I came across a headline on MSN.com, which read something to the effect of “The smartest people tend to say these three words…” Well, like just about everyone else, I want to be smart, or at least smarter, so I clicked on the link.
I was relieved to see that the three words it said that the smartest people say more often are “I don’t know.”
I have an interesting relationship with these three words. When I was young and unsure, back in my follow the crowd and agree with everyone years, you’d have been hard pressed to hear me say that I didn’t know anything.
I knew everything, and I’d make up stuff to cover for what I didn’t know. Even if it were a situation where I couldn’t make stuff up, I’d try to let on that I knew what I didn’t.
This was largely do to the uncertainty and the feelings of inferiority brought on by my drinking life.
As a problem drinker, I always felt guilty and unsure of myself, and I tirelessly worked at proving I was worth more than I felt I was. I told self-elevating lies about things I’d done, places I’d been, events I attended…and things I knew fell right in with that.
The irony is, of course, the more I acted like I knew that I didn’t, the more I talked about things that I knew nothing of, the less I learned.
I say that these tendencies were largely brought on by my drinking life, but they weren’t completely tied to that. If they were, I wouldn’t have begun to amend these character flaws until I got sober. That wasn’t entirely the case.
Getting sober did help, but I’d made positive movement prior to that. I think college helped (I went back to school at 32 and got my Bachelor’s at 37), and I know that having kids helped (Finn and Simon were six and two when I took what I hope will always be my last drink), but getting deeper into my sobriety has certainly benefited.
These days, “I don’t know” is one of my favorite phrases to utter. It doesn’t rank as high as “I love you” and “Thy will be done,” but it’s pretty high.

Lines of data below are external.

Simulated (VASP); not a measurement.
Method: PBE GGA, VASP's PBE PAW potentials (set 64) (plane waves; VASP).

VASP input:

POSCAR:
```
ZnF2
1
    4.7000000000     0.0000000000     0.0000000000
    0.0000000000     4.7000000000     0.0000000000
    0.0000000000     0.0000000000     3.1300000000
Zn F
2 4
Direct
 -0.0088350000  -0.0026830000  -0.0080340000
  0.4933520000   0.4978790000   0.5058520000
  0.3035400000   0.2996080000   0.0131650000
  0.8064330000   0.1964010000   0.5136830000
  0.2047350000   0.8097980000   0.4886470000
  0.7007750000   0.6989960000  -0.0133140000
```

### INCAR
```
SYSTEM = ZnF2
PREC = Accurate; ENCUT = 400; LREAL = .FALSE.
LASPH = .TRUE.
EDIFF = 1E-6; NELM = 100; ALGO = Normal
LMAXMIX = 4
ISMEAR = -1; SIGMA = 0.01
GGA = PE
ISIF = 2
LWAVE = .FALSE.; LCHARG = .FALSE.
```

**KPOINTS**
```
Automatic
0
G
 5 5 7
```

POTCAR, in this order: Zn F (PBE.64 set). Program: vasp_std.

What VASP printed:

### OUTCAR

Saying “I don’t know” means that I accept the limits of my humanity. What’s more, those words don’t stand alone; rather, they beg other words. When I say “I don’t know,” it can lead to someone teaching me something. I don’t know, but I’m listening. I don’t know, but I’m willing to learn.
These are broken and incomplete thoughts, my friends, but they are what they are. I could go back and polish them, clarify, expand, but I’m not going to do that. Sure, I’ll give it a quick grammar check and see if there are any commonly confused words, but then I’m just going to give them to you for whatever use you can take from them. The guy I used to be, he who knew everything, wouldn’t have stopped at that. That would have risked them ever making it to you at all. That’s not me these days. The words are down; the point is made; the seen is sewn.
I think I’ll continue with this later, but for now I think this is enough. I hope you agree.
I love you, my friends. Even those I don’t know, I love you. I love you because I love your struggle. Yours is different than mine, but that doesn’t mean that you didn’t get up this morning hoping to efficiently take care of all the things your station requires. I’ll let you in on a little something: there are those who didn’t. There are those who go about their days with what Sandburg termed “a lobster’s ease of life.” They’re living it up and spending all their time seeing what all they can get and do for themselves. I love you for not throwing in with that lot. Whether or not we’ll ever know how, my life, the life of every human alive right now is better because you woke up this morning a gave a damn, and I love you for it. You, your loved ones, and your efforts are in my prayers.